It's been five years since Yuck's eponymous debut album, which impressively harnessed a post-grunge sound that made that record feel like a legitimate 1990's relic, rather than a pale imitation. That the band from London haven't quite managed to capture the same magic formula since, is perhaps less of a surprise given that then frontman Daniel Blumberg left in 2013. Third album Stranger Things is an attempt to banish some of the ghosts associated with such a major shift so early in a musical career. While the band may feel these new songs present a strong statement that they've now found their niche, I'm a little less convinced as it falls between two stalls.
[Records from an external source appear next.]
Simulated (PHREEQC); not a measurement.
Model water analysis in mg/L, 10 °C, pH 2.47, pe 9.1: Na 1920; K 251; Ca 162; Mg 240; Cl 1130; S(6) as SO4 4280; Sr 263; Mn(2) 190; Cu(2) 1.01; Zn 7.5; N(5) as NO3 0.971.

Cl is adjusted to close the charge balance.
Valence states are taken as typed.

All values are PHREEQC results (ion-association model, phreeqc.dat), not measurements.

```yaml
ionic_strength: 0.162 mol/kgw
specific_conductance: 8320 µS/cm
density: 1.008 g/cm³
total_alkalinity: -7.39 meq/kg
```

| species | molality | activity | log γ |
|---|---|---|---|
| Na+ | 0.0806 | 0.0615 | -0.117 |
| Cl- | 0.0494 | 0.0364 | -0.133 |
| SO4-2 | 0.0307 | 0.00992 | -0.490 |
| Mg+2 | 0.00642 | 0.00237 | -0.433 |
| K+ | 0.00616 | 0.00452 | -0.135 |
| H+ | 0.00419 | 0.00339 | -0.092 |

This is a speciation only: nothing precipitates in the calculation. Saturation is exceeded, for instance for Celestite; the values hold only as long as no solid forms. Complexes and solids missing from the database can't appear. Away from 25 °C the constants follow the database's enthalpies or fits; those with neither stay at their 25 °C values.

It all starts positively enough, 'Hold Me Closer' and 'Cannonball' showcase a return to the sound of the first album. It's all fuzzy guitars and catchy hooks, it feels effortless and fun. That these two songs were put out as singles prior to Stranger Things' release isn't a shock then, but they do misrepresent the rest of the material here. The opening six and a half minutes of the album are visceral and pack a punch, but a sudden shift in gear finds Yuck embracing the quieter more sullen shoegaze sound of their second record. 'Like A Moth' sounds eerily reminiscent of Beach House's recent work, however it's an inferior take on that dream-pop sound. Stranger Things then veers haphazardly between these two extremes and doesn't really ever settle on something in-between that Yuck could claim as their own.
Singer and guitarist Max Bloom's comments around Stranger Things seem to be keen to point out that this is a set of songs that lay bare the process of Yuck working through their past problems. Rather than feeling triumphantly cathartic though the material for the most part sounds transfixed by angst. The title track sounds suspiciously like a jaunty Bluetones cast-off, yet features a chorus mantra of "I hate myself". It all feels too much like a teenage diary, which rarely equates to a strong artistic statement.
Musically no matter what Yuck turn their hand to here, it's all very accomplished. It treads a fine line between sounding familiar and derivative. Rarely does Stranger Things stray into the latter category, although it wears it's influences proudly on it's sleeve. Bassist Mariko Doi's turn on lead vocals for 'As I Walk Away' is also a pleasant surprise adding an ethereal sheen to one of the stronger moments here.
Stranger Things is a portrait of a band struggling to settle on a sound that defines them, and it suffers because of it. If the band had stuck to the conviction of the opening salvo or alternatively explored the quieter corners of the album in more depth I suspect Stranger Things would be a more satisfying listen. These songs were recorded in a home studio for the most part and while it sounds polished, perhaps a limited amount of time in an established studio or a label applying an amount of pressure to the band could have actually benefited Yuck by imbuing the songs here with a little more urgency. By no means a disaster, Stranger Things doesn't hold a torch to Yuck's eponymous debut.